It is not only individual students who lose if such “basketweaving” programs become available only to those with the mobility and financial wherewithal to access a handful of surviving programs. Fields that offer critical perspectives on the world we have, indeed, that let us see that this world could be otherwise, are vital both to democratic health and livable futures.

Historically, a distinguishing strength of Canada’s postsecondary system has been a broad equality of educational opportunity in the sense that wherever in the country you studied, you could rely on getting a widely-recognized high quality education. Underfunding combined with privatization and marketization threaten that in the ways discussed above. Under current circumstances, the federal focus on attracting international talent asks us to welcome new colleagues into a system under severe strain. It also risks new kinds of inequities and divisions, as opportunities go disproportionately to a handful of research-intensive institutions and units, while the rest fight for crumbs.

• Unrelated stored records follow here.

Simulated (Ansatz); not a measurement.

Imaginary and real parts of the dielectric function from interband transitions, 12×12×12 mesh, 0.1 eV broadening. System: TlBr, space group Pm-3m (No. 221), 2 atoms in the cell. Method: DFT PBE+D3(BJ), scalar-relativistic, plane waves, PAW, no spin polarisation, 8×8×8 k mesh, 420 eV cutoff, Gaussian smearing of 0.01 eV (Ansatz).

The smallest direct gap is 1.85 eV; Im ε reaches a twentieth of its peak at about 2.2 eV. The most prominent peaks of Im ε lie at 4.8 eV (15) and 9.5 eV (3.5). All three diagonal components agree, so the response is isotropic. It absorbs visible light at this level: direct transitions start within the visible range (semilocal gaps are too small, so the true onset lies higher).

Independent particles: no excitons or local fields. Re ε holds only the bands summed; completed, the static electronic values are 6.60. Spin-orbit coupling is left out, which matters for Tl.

What’s needed now is a coherent national strategy to stabilize our system, encompassing a commitment to retain and nurture Canadian talent and to welcome international students and scholars for sound educational reasons, not as a compensatory revenue stream. Canadians are rightly proud of our public K-12 system, funded by taxpayers and free at the point of delivery. And while we are not there yet, the multilateral framework that brought a new focus on building out accessible quality Early Childhood Education across Canada is a welcome move in the right direction. It is now time for a federal-provincial strategy on public postsecondary education: essential infrastructure in this nation-building era.